Step 1: Sizing and Siting the Rain Garden

Site Selection

Home rain gardens can be in one of two places – near the house to catch only roof runoff or farther out on the lawn to collect water from the lawn and roof. To help decide where to put a rain garden, consider these points:

• The rain garden should be at least 10 feet from the house so infiltrating water doesn’t seep into the foundation.
• Do not place the rain garden directly over a septic system.
• It may be tempting to put the rain garden in a part of the yard where water already ponds. Don’t! The goal of a rain garden is to encourage infiltration, and your yard’s wet patches show where infiltration is slow.
• It is better to build the rain garden in full or partial sun, not directly under a big tree.
• Putting the rain garden in a flatter part of the yard will make digging much easier. For example, a rain garden 10 feet wide on a 10% slope must be 12 inches deep to be level, unless you import topsoil or use cut and fill.

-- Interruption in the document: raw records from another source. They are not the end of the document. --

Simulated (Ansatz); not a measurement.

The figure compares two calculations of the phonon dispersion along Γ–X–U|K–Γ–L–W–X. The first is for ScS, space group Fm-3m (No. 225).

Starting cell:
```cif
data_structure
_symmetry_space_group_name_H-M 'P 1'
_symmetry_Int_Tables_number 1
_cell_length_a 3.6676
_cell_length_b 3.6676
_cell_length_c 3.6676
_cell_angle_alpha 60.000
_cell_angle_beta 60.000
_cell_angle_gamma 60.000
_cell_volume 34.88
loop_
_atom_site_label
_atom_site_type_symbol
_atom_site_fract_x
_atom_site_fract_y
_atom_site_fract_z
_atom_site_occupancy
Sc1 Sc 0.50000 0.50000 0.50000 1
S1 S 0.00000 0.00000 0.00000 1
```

What size should the rain garden be?

The surface area of the rain garden can be almost any size, but time and cost will always be important considerations in sizing decisions. Any reasonably sized rain garden will provide some stormwater runoff control. A typical residential rain garden ranges from 100 to 300 square feet. Rain gardens can be smaller than 100 square feet, but very small gardens have little plant variety. If a rain garden is larger than 300 square feet it takes a lot more time to dig, is more difficult to make level, and could be hard on your budget.

The size of the rain garden will depend on..

oWhat size looks best on your landscape

oWhat type of soils the garden will be planted in

After choosing a rain garden depth, identify the lawn’s soil type as sandy, silty, or clayey. Sandy soils have the fastest infiltration; clayey soils have the slowest. Since clayey soils take longer to absorb water, rain gardens in clayey soil must be bigger than rain gardens in sandy or silty soil. If the soil feels very gritty and coarse, you probably have sandy soil. If your soil is smooth but not sticky, you have silty soil. If it is very sticky and clumpy, you probably have clayey soil.

oHow much roof and/or lawn will drain to the garden

If you want to build a garden that can handle all the runoff it is likely to receive, the next step in choosing your rain garden size is to find the area that will drain to the rain garden. As the size of the drainage area increases so should the size of the rain garden. There is some estimating in determining the size of a drainage area, especially if a large part of the lawn is up-slope from the proposed garden site. Use the suggestions below to estimate the drainage area without spending a lot of time, and then turn to pages 8 and 9 of Wisconsin’s Technical Rain Garden Manual to calculate the actual size of your garden.


Rain gardens less than 30 feet from the downspout

  • In this case, where the rain garden is close to the house, almost all water will come from the roof downspout. Walk around the house and estimate what percent of the roof feeds to that downspout. Many houses have four downspouts, each taking about 25% of the roof’s runoff.
  • Next find your home’s footprint, the area of the first floor. If you don’t already know it, use a tape measure to find your house’s length and width. Multiply the two together to find the approximate area of your roof.
  • Finally, multiply the roof area by the percent of the roof that feeds to the rain garden downspout. This is the roof drainage area.

Rain gardens more than 30 feet from the downspout

  • If there is a significant area of lawn uphill that will also drain to the rain garden, add this lawn area to the roof drainage area. First find the roof drainage area using the steps above for a rain garden less than 30’ from the downspout.
  • Next find the area of the lawn that will drain to the rain garden. Stand where your rain garden will be and look up toward the house. Identify the part of the lawn sloping into the rain garden.
  • Measure the length and width of the uphill lawn, and multiply them to find the lawn area.
  • Add the lawn area to the roof drainage area to find the total drainage area.


oHow deep the garden will be

A typical rain garden is between four and eight inches deep. A rain garden more than eight inches deep might pond water too long, look like a hole in the ground, and present a tripping hazard for somebody stepping into it. A rain garden much less than four inches deep will need more surface area to provide enough water storage to infiltrate all the storm water from larger storms.